WASHINGTON (Reuters) - Ethnically and racially driven terrorism rose alarmingly in 2018 both worldwide and in the United States, and groups have often mimicked the tactics of armed Islamist militants to radicalize and recruit people, the U.S. State Department said on Friday.
“Similar to Islamist terrorism this breed of terrorism is inspired by hateful, supremacist and intolerant ideology,” Nathan Sales, the State Department’s counterterrorism coordinator, told a briefing, adding that the 2018 attack by a gunman who killed 11 people at a synagogue in Pittsburgh was an example of the rising trend.
“Make no mistake we will confront all forms of terrorism no matter what ideology inspires it,” Sales said.
He added that white supremacist and other racially motivated terror organizations were copying strategies from armed Islamist groups.
“They are in a sense learning from their jihadist predecessors in terms of their ability to raise money and move money, in terms of their ability to radicalize and recruit.”
Mass shootings that killed dozens of people this year in the United States have fueled a long-running debate over gun control.
In August, a suspected white nationalist shot dead 22 people at a Walmart store in El Paso, Texas, shortly after posting an anti-Hispanic manifesto online.
U.S. President Donald Trump said after the shooting that Americans “must condemn racism, bigotry and white supremacy” and blamed the internet and violent video games for fostering violence but some Democrats and El Paso residents said Trump’s own rhetoric about an immigrant “invasion” had contributed to racial division.
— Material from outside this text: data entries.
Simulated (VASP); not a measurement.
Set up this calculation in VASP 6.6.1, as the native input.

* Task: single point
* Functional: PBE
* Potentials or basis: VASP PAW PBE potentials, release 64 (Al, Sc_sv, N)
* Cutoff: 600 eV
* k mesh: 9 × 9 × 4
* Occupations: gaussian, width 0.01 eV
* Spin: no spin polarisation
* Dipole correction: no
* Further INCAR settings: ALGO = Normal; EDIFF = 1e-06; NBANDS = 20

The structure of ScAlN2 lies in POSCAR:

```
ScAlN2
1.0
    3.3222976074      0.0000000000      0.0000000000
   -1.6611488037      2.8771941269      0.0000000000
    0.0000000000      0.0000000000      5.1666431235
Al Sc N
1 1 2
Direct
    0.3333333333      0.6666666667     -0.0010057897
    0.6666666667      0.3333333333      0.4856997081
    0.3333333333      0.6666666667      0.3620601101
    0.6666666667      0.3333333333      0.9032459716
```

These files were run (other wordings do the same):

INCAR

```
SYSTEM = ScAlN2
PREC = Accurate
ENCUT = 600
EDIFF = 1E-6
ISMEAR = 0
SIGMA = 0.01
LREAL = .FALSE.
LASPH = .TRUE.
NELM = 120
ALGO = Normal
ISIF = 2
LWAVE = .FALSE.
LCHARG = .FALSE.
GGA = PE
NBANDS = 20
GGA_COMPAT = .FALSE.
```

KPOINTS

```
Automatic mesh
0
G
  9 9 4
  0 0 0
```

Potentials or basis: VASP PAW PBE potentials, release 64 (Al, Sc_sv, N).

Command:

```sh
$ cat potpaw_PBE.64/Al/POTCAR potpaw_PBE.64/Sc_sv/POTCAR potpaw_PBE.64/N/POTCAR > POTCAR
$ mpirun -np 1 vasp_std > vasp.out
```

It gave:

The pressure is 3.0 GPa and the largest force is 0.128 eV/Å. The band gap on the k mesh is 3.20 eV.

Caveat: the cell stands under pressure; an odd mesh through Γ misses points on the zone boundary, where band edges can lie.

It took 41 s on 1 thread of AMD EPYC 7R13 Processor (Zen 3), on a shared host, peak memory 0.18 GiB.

Asked if any neo-Nazi or white supremacist groups inside the United States had been identified as terrorist organizations, Sales said State Department deferred to the FBI and Department of Homeland Security when it comes to combating domestic terrorism threats.
But he added that the State Department was working with technology companies to develop positive narratives against hateful messages and international partners to mobilize action against these networks.